1004 Counting Leaves (30 分)
A family hierarchy is usually presented by a pedigree tree. Your job is to count those family members who have no child.
Input Specification:
Each input file contains one test case. Each case starts with a line containing 0<N<100, the number of nodes in a tree, and M (<N), the number of non-leaf nodes. Then M lines follow, each in the format:
ID K ID[1] ID[2] … ID[K]
where ID is a two-digit number representing a given non-leaf node, K is the number of its children, followed by a sequence of two-digit ID’s of its children. For the sake of simplicity, let us fix the root ID to be 01.

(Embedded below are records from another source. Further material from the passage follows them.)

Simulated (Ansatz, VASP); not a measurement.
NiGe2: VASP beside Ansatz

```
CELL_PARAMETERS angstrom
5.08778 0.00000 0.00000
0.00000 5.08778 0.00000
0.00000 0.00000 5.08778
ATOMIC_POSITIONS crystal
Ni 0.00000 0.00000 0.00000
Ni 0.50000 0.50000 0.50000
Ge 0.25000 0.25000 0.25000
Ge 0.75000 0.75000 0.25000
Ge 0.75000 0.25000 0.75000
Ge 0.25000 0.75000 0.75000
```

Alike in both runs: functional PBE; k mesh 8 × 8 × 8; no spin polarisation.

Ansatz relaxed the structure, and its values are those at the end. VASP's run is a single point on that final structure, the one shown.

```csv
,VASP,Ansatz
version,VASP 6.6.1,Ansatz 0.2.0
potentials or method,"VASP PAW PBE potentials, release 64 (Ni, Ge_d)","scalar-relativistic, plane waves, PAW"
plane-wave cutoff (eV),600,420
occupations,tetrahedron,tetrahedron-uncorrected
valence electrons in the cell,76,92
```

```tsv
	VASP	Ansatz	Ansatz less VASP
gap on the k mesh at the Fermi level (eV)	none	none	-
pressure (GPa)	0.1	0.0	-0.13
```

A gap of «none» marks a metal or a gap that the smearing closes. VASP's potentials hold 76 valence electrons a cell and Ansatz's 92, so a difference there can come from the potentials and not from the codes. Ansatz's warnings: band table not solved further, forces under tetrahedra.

The input ends with N being 0. That case must NOT be processed.
Output Specification:
For each test case, you are supposed to count those family members who have no child for every seniority level starting from the root. The numbers must be printed in a line, separated by a space, and there must be no extra space at the end of each line.
The sample case represents a tree with only 2 nodes, where 01 is the root and 02 is its only child. Hence on the root 01 level, there is 0 leaf node; and on the next level, there is 1 leaf node. Then we should output 0 1 in a line.
Sample Input:
2 1
01 1 02
Sample Output:
0 1
解析
要求计算树的每一层叶子结点的数量。
树用静态实现:PAT && 树。
遍历用DFS或BFS都行。
#include<algorithm>
#include<cstdio>
#include<iostream>
#include<queue>
#include<string>
#include<cmath>
const int maxn = 101;
using namespace std;
int LayerTable[101]{0};
struct node {
int layer;
vector<int> child;
node() :layer(0) { }
}Node[maxn];
int BFS() { // ROOT is 01;
int maxlayer = 0;
queue<int> Q;
Node[1].layer = 0;
Q.push(1);
while (!Q.empty()) {
int temp = Q.front();
Q.pop();
if (maxlayer < Node[temp].layer)
maxlayer = Node[temp].layer;
if (Node[temp].child.empty())
LayerTable[Node[temp].layer]++;
else
for (auto x : Node[temp].child) {
Q.push(x);
Node[x].layer = Node[temp].layer+1;
}
}
return maxlayer;
}
int main() {
int N, M;
scanf("%d %d", &N, &M);
for (int i = 0; i < M; i++) {
int father, K, son;
scanf("%d %d", &father, &K);
for (int i = 0; i < K; i++) {
scanf("%d", &son);
Node[father].child.push_back(son);
}
}
int maxlayer = BFS();
for (int i = 0; i < maxlayer + 1; i++)
printf("%d%c", LayerTable[i], i == maxlayer ? '\n' : ' ');
}